Hastings has not one, but two funicular railways, trundling up the chalk limestone cliffs from the town centre. Each costs 4 GBP for a return – and it’s well worth a ride on both, but for different reasons. Open since 1891, the West Hill Lift is the oldest. Step on board one of its quaint butter-coloured carriages from the heart of Old Town, and you’ll ascend through a brick tunnel to Hastings Castle (more on this later). Meanwhile, the newer East Hill Lift is the one for a scenic journey. Alight at the fishing and cultural quarter and glide up to the entrance of Hastings Country Park Nature Reserve, where you’ll find 5km of stunning coastal walking trails at your feet.
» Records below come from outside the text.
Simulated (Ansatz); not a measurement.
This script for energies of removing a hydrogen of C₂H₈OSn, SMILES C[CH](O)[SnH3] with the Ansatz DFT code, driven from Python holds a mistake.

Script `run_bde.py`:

People take history-making into their own hands in Hastings, which has spawned a vibrant independent museum scene. At the Shipwreck Museum – with its haul of maritime artefacts from the British channel – trustees are often roaming the museum floor, sharing their enthusiasm and bringing exhibits to life. One of them led us over to some Roman sandals he’d discovered in the archive during lockdown, and encouraged us to touch a 4,000-year-old Bronze Age tree that had been nearly perfectly preserved by salt water. Hastings’ True Crime Museum is another complete one-off. The morbid collection of memorabilia from infamous true crimes is heightened by the museum’s location inside a 3,000 sq ft network of caves. Allow at least an hour to pore over relics from all manner of gangsters, drug lords and serial killers – including the Kray twins’ boxing gloves – and listen in on killers’ confessions caught on tape, echoing eerily off the caves’ walls…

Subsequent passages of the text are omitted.